Of Mice And Men
- Alex Eades
- 10 August 2015
This article is from 2015.
Steinbeck’s classic novella is brought to life
First published in 1937, John Steinbeck’s much loved novella, Of Mice And Men, has graced the stage on many occasions all around the world, tackling major universal themes like friendship, loneliness and powerlessness in an oppressive world. And while this well-acted production does shine a light on such themes, it seems to be only skimming the edges of Steinbeck’s work.
George and Lennie are two migrant ranch workers searching for their place in the world and a better future for the two of them. George is a quick-witted, ambitious man, whilst Lennie is a large, simple minded, if well-meaning figure, that just wants to live off "the fatta’ the lan’” and look after rabbits. Together they search for their own little piece of paradise, only to discover harshness and, ultimately, tragedy that will ultimately destroy them both.

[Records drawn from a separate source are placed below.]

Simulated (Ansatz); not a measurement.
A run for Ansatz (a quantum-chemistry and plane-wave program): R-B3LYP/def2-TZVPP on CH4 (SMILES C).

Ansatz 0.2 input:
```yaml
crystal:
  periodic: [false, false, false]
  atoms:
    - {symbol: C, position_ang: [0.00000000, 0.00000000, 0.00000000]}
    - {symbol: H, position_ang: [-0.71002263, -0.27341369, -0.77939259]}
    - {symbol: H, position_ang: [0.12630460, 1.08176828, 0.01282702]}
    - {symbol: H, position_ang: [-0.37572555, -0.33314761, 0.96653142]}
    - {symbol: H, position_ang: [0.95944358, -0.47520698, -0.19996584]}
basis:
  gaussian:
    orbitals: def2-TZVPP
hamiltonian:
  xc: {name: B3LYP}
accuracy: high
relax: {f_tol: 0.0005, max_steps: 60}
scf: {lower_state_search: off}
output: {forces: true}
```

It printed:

This two-hander is expertly acted by Michael Roy Andrew and Nigel Miles-Thomas, who bring these two iconic characters to life with such apparent ease that it is difficult to see anybody else performing these roles now. The physicality of the two men is identical to that described in the novella and the commitment to the role and to the intensity of the moment is admirable.
The play itself does not have the depth of the novella, which is largely down to its small cast. The complexities of the additional characters are missed out almost entirely and we are left with something not quite as rich and, therefore, not quite as enjoyable.
Gilded Balloon, 622 6552, until 31 Aug (not 17), 1.30pm, £9–£12 (£7.50–£8.50).